A discarded 11″ x 27″ cabinet door leaning against the garage wall called to Kathy Koontz (Flowertownoriginals). The door begged for a second chance and Kathy was in a mood to grant it.
She painted the door and scooped up all the scrappy polymer bits lying around.
Stems and leaves grew first. Then the scraps organized themselves into jolly layered blooms.
The playful process made Kathy remember how much fun wall art can be.
It’s been a fruitful week for Ontario’s Seanna Bettencourt (thepolymergarden) as she launches into week 2 of a 33-week challenge. She devoted this week to improve the process. Seanna’s cane-slice petals gently cup the buds.
First came the design and petal making. Assembling was too fiddly and intensive for production. She refined and refined until, like Goldilocks, she got it just right. Here’s the finished product.
Now that February is thawing in this hemisphere, we’re thumbing through garden catalogs and skewing our palettes to pinks, yellows, and greens.
Utah’s Mary Anne Loveless can’t wait. The green sprouts in her garden prompted her to heap flowers on these earrings in her spring collection. Let’s celebrate Spring Fever!
Over at StudioMojo, we’re still harvesting tips from this month’s online conferences and classes. If you’re in the mood tor the best homemade tools and the most clever new designs, hop over to the right column and sign up for Saturday’s newsletter.
Chicago’s Ann Duncan Hlavach brings us an end-of-the-summer flower. She tucks them in her outrageous garden among their more perishable, less flamboyant cousins.
If you need a pleasant diversion (and who doesn’t), take a stroll along Ann’s garden path.
I was about to hang an “out of order” shingle on the blog today. I have 24 swap items that need to get in the mail tomorrow.
Why not let you see my kitchen counter/studio in a frantic mess as I cut out my flowers? A couple of tools I need are in the “real” studio, of course.
It’s a flower theme. These are flowers that will be put on wires/stakes to grace gardens. We try not to be competitive but who are we kidding? I made my own templates from takeout containers. (I seem to have a lot of those.) That’s a story for later.
Twelve more cutouts and I can go to bed. You’re not seeing the finished product. With any luck, I can group them for a shot tomorrow. Yawn! Wish me luck. Procrastinators unite!
Wearable signs of hope, growth, and comfort for all! That’s the tagline that Minnesota’s Chris Baird gives her small brooches made of sweetly colored cane slices.
She likes to stick to geometrics and color these days though she’s had a long career in various media. You’ll want to explore what grows in her polymer garden on Facebook.
Make yourself a sprig of hope and fasten it to your lapel this fine spring Monday.
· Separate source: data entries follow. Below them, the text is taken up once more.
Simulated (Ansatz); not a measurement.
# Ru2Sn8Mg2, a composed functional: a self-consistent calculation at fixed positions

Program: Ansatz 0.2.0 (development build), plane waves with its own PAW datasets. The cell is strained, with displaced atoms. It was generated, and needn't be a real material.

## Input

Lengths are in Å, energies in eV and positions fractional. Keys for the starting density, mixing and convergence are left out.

Utah’s Jana Roberts Benzon can’t stop carving polymer and now she understands why. Jana explains.
This newest mash-up of my carving and murmuration techniques has been rewarding, As I was making these small arrangements I realized that something felt very familiar. For 20 years, I had my own floral design company! Assembling these new little gardens woke up some old muscle memory from my floral work. There it was, ready for service! The body doesn’t forget. Those things we practice lie in wait for later use.
Textiles, illustration, painting, cooking and other crafts we’ve loved can imbue works with our history. What echoes from your past reappear in your designs?
This butterfly bush (more pix here) is a group project from the polymer clay students at the Ohio Reformatory for Women for the Into the Forestexhibit.
The clay came from generous artists who were destashing. (The ORW students are happy to condition old polymer. Let me know if you’re cleaning out and have extra clay.)
They created 27′ of big hole beads that were slipped onto brass rods and inserted into a wooden base made by my husband. The brass rods couldn’t be taken into the facility so we had to visualize the piece and assemble it at home. I’ll take the whole shebang apart to ship it off to Pittsburgh.
Will you be part of this international exhibit? The deadline has been extended to May 1.
You have plenty of time to make your mark on the fanciful forest that Laura Tabakman, Julie Eakes, Emily Squires Levine, Libby Mills and Nancy Travers concoct from your submissions.
The event opens in Pittsburgh in November with a teaser preview on view at Synergy4 in August. Are you tempted to make some beads to cheer up your own garden?